Let’s say I have two targets that I am working on Windows. Both of those targets include this CmakeLists.txt file as it is where the main executable is created for both of them. I use a visual studio generator for both of them.
One target has a dependency on some other external my_awesome.dll library that is linked to the executable and is its runtime dependency. The other target is just standalone main.cpp
So what happens is that target with the external library dependency will build successfully while the other will build but will error out at a post-build step. The reason is that TARGET_RUNTIME_DLLS will evaluate to an empty string and CMake will try to use that empty string as an argument for a CMake post-build copy command and will fail since the command will look malformed.
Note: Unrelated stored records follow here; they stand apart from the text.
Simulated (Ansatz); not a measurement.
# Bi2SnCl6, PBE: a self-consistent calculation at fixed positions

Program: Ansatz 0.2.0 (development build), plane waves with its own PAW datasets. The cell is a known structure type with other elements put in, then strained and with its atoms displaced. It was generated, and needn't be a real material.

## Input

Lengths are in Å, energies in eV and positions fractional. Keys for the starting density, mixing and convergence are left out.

The copy command will look like below which will miss the actual DLL file that is needed to be copied.
Since there should be no DLL, I would expect that this post-build command should not even show up in the first place.
I think that cmake -E copy could have better syntax here. There is the cp -t <dest> flag which, if supported, would allow cmake -E copy -t $<TARGET_FILE_DIR:exe> $<TARGET_RUNTIME_DLLS:exe> which would work much better if the DLLS genex expands to nothing.
Note that the code example you have does not have any DLL dependencies, so it being empty is fine. I would first check that the imported targets you’re using actually know where their .dll file is (i.e., check the properties on the targets).
Sure, it could be improved (mainly be CMake providing better imported target utility bits myself). I’m just saying that there are times you’ll also actually have no dependencies and -E copy will fail.
Is there any plan to add this functionality? It seems easy and would really help simplify custom commands (even beyond this). I just bumped in to this exact issue today and wound up “fixing” it with an if (WIN32) check.
I think an issue would be the first step. But a solution would be accepted. I think best would be to add a -t <target dir> flag to cmake -E copy so that an otherwise-empty list of arguments still makes sense. That signature can then be used to do this.